Janine refers to herself as an "addict". She's got depression, anxiety and post-traumatic stress disorder.
She says what she needed and needs is mental health support and drugs rehab not jail.
"Why send young girls to prison? You're in for petty crime but you're in with serious criminals doing 22 years. You're learning nothing good from prison."
Before prison she was given a number of community orders. But she says they didn't help to change her behaviour and that she failed on them because she kept failing to keep appointments.
"I need help," she says. "Professional help."
Lord Turnbull, senator member of the Scottish Sentencing Council, said young people should be treated differently to adults in sentencing because they were different.
"Generally speaking a young person's cognitive function will be less developed than an adult person and their life experiences will be different," he said.
"These are factors which will be required to be taken into account of in sentencing culpability or blameworthiness."

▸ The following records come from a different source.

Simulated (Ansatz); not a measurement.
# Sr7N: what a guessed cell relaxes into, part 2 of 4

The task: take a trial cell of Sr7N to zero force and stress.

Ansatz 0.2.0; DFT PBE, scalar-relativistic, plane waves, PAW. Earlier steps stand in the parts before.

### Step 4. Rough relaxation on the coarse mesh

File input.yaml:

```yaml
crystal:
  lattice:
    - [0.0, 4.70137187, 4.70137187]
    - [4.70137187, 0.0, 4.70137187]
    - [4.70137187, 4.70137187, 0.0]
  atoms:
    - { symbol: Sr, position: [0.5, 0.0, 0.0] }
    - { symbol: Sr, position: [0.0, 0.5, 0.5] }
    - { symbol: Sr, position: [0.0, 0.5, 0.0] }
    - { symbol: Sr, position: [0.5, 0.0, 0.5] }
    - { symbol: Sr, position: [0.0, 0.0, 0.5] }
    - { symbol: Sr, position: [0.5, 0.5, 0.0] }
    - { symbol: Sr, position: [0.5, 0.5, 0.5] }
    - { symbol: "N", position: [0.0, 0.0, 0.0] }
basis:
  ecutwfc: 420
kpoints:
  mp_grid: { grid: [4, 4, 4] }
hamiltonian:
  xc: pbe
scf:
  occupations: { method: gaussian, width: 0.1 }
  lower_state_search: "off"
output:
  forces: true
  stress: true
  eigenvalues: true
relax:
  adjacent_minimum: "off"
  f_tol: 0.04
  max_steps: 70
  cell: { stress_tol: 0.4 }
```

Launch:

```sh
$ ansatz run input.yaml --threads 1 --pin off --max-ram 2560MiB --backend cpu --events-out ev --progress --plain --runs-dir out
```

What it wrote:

About 17,000 young people are sentenced each year and it is estimated more than 2,000 are jailed.
The latest figures show about 750 males and 60 females under 21 are given custodial sentences each year as well as about 4,000 men and 300 women between the ages of 21 and 30.
The Scottish Sentencing Council's research into cognitive maturity was carried out by the University of Edinburgh, which found that the brain continues to develop well into adulthood and does not reach maturity until about 25 to 30.